Data Sources
Tecton Data Sources are used to declare Tecton's connection to your data. Data Sources can be read to create features with a Feature View.
The Data Source abstraction simplifies your feature definitions by:
- Providing a consistent data source interface that isolates modeling logic from the implementation details of any specific data source.
- Merge stream and batch data sources to consistently supply online and historical data to Streaming Feature Views.
There are two types of Data Sources:
BatchSource
: Configures the connection to exactly one batch data source, such as a Hive table, data warehouse table, or a file.StreamSource
: Configures the connection to one stream data source (such as a Kafka Topic or a Kinesis Stream). A stream source must be "backed" by a historical event log in a batch source.
Batch Sources
A BatchSource
is required to create features from your data with a BatchFeatureView
. When calculating feature values, Tecton will read data from the data source defined by BatchSource
.
BatchSource
may optionally contain a timestamp column representing the time of each record. Values in the timestamp column must be one of the following formats:
- A native TimestampType object.
- A string representing a timestamp that can be parsed by default Spark SQL
yyyy-MM-dd'T'hh:mm:ss.SSS'Z'
- A customized string representing a timestamp, for which you can provide a custom timestamp_format to parse the string. The format has to follow this guideline
Defining a BatchSource
-
Create a configuration that is specific to your data source. Tecton currently supports:
FileConfig
: Single-file data source (such as a file on S3)HiveConfig
: Hive (or Glue) TableRedshiftConfig
: Redshift Table or QuerySnowflakeConfig
: Snowflake Table or Query
Note
Tecton on Snowflake only supports
SnowflakeConfig
.The complete list of configurations can be found in API Reference.
-
Define a
BatchSource
that references the configuration defined in the previous step:name
: A unique identifier for the batch source. For example,"click_event_log"
.batch_config
: The configuration created in the step above.
See the Data Source API reference for detailed descriptions of Data Source attributes.
Example
The following example defines a batch source based on a Snowflake table.

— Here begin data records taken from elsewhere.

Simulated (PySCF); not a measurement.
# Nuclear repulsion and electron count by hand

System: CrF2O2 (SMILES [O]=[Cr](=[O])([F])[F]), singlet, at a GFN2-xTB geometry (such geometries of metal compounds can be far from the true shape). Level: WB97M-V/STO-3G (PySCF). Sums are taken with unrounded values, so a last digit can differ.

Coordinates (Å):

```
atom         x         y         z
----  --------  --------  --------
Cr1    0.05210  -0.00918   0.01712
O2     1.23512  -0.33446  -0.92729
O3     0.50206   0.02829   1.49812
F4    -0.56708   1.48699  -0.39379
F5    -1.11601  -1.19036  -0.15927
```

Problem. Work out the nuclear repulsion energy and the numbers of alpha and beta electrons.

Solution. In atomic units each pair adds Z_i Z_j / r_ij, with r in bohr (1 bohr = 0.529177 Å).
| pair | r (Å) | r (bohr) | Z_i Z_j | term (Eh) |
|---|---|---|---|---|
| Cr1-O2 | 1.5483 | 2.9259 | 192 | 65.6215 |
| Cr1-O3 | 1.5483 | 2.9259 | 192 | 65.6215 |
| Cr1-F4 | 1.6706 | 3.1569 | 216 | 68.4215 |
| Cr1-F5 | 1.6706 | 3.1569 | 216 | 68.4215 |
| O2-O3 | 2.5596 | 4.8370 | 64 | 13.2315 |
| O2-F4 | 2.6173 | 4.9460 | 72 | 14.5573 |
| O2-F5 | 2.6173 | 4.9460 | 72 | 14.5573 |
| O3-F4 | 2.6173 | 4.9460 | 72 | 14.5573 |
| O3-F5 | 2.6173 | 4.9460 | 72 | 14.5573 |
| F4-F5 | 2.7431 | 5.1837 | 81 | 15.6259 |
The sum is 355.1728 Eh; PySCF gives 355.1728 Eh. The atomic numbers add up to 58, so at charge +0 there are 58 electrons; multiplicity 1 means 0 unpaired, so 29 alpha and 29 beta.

click_stream_snowflake_ds = SnowflakeConfig(
url="https://[your-cluster].eu-west-1.snowflakecomputing.com/",
database="YOUR_DB",
schema="CLICK_STREAM_SCHEMA",
warehouse="COMPUTE_WH",
table="CLICK_STREAM",
)
clickstream_snowflake_ds = BatchSource(
name="click_stream_snowflake_ds",
batch_config=click_stream_snowflake_ds,
)
Stream Sources
Tecton makes it easy to provide up-to-date streaming data for your models. Once you've defined a StreamSource
, you can create features from a StreamFeatureView
.
Stream + Batch Requirement
Tecton backfills and process streaming events from a single feature pipeline definition. In order to enable backfills, Tecton requires StreamSource
to define both a streaming input, as well as a log of historical events from a batch source.
Tecton will read from the batch source for backfills or when materializing to the offline store, or interactively historical data using the SDK. Materialization to the online store in steady-state is based on the stream source.
Defining a StreamSource
-
Create a configuration that is specific to your streaming data source. Tecton currently supports:
KinesisConfig
: an AWS Kinesis StreamKafkaConfig
: a Kafka topic
The complete list of configurations can be found in API Reference.
-
Create a configuration that for your batch data source. E.g.
HiveConfig
orSnowflakeConfig
. -
Define a
StreamSource
that references the configuration defined in the previous step:name
: A unique identifier of the stream source. For example,"click_event_log"
.batch_config
: The configuration created in the step above.stream_config
: The configuration created in the step above.
Streaming Message Deserialization
A StreamSource
requires instructions for deserializing each message. This is provided using the post_processor
parameter, whose value is a function containing PySpark code that deserializes a PySpark DataFrame
. The function maps the schema used by the stream's raw data to the batch data source's schema. When Tecton runs the function, it validates that the schemas match.
Building on the example above, here's a deserialization function that unpacks a payload nested in a raw JSON event envelope:
def raw_data_deserialization(df):
from pyspark.sql.functions import from_json, col
PAYLOAD_SCHEMA = (
StructType()
.add("accountId", StringType(), False)
.add("description", StringType(), False)
.add("transaction_id", StringType(), False)
)
EVENT_ENVELOPE_SCHEMA = (
StructType()
.add("timestamp", TimestampType(), False)
.add("payload", PAYLOAD_SCHEMA, False)
)
value = col("value").cast("string")
df = df.withColumn("event", from_json(value, EVENT_ENVELOPE_SCHEMA))
df = df.withColumn("accountId", col("event.payload.accountId"))
df = df.withColumn("description", col("event.payload.description"))
df = df.withColumn("transaction_id", col("event.payload.transaction_id"))
df = df.withColumn("timestamp", col("event.timestamp"))
return df
click_stream_kafka_ds = KafkaConfig(
watermark_delay_threshold=timedelta(days=7),
kafka_bootstrap_servers="127.0.0.1:12345",
topics="click-events-json",
timestamp_field="click_event_timestamp",
post_processor=raw_data_deserialization
)
Example
With our stream translator defined above, this sample below shows code that defines a data source backed by a Kafka topic and a Snowflake table.
click_stream_snowflake_ds = SnowflakeConfig(
url="https://[your-cluster].eu-west-1.snowflakecomputing.com/",
database="YOUR_DB",
schema="CLICK_STREAM_SCHEMA",
warehouse="COMPUTE_WH",
table="CLICK_STREAM",
)
click_stream_kafka_ds = KafkaConfig(
watermark_delay_threshold=timedelta(days=7),
kafka_bootstrap_servers="127.0.0.1:12345",
topics="click-events-json",
timestamp_field="click_event_timestamp",
post_processor=raw_data_deserialization
)
click_stream_ds = StreamSource(
name="click_stream_ds",
batch_config=click_stream_snowflake_ds,
stream_config=click_stream_kafka_ds
)